An air of history

Chiang Mai mayor, Tassanai Buranupakorn wants to cultivate the history of the Old City for tourists to understand and appreciate the city's heritage.

By | Tue 1 Jan 2013

Plans are afoot for the old moated city. More cobbled roads are being planned to lend the Old City an air of history, more unsightly wires are about to be buried to keep modernity at bay, Wat Phra That Doi Suthep has just renovated the navel of the city shrine (the gilded viharn jutting out into the road next to the Three Kings Monument), the Chiang Mai Municipality officially opened up the Lanna Folklife Museum and the Chiang Mai Historical Centre, the World Bank will soon fund the renovation and upgrade of the Three Kings Monument square, and the Women’s Correctional Institution is being moved out of the city to be replaced by either another museum or a park. The Historical Zone of Chiang Mai, first conceptualised by ex Prime Minister Thaksin Shinawatra and Mayor Boonlert Buranupakorn eight years ago, is finally being realised.

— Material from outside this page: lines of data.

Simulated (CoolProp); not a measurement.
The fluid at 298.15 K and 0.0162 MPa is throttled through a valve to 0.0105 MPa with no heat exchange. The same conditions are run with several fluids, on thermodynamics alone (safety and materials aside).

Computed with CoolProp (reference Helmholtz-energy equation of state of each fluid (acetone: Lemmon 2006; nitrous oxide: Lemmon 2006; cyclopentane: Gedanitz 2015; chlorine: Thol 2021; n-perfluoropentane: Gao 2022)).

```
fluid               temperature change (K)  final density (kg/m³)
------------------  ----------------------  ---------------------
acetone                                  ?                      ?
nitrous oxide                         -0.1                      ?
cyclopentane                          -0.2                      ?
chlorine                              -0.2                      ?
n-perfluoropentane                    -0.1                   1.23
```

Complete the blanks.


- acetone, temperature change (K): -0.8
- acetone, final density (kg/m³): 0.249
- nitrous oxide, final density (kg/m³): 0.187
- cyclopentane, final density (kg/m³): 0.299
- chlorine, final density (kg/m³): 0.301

“We want visitors to come to the Old City, rent a bicycle, and spend their day riding around learning about Lanna arts, history and culture, admiring architecture, sampling local food and enjoying a professionally run, informative and interactively fun experience,” said Tassanai Buranupakorn, Lord Mayor of Chiang Mai.

The mayor is also introducing a strict new zoning law for the city centre which will control the colour, height, and even designs of buildings. “We are hoping that people will comply for the sake of the city, but if not we will have the law behind us. We want buildings to be unique, but respectful of Lanna heritage. We will even control the proliferation of signs and billboards,” he expanded.

A budget of over 100 million baht has been used to convert the old courthouse in front of the Three Kings Monument into the Lanna Folklife Museum, as well as construct a new building behind the existing City Arts and Cultural Centre to house the Chiang Mai Historical Centre. While the information provided is bite-sized, it is prettily packaged and infused with the essence of Lanna…or at least the idealised interpretation of such essence. These museums, while not ground-breaking, should add to the tourism lustre of Chiang Mai, and be a fine addition to the city’s growing tourist attractions.

While there will soon be group passes for all of these museums, at this point, tickets cost 20 baht for a Thai adult, 90 baht for a foreign adult; 10 baht for a Thai child and 40 baht for a foreign child. Open 8.30 a.m. to 5 p.m. Tuesdays through Sundays.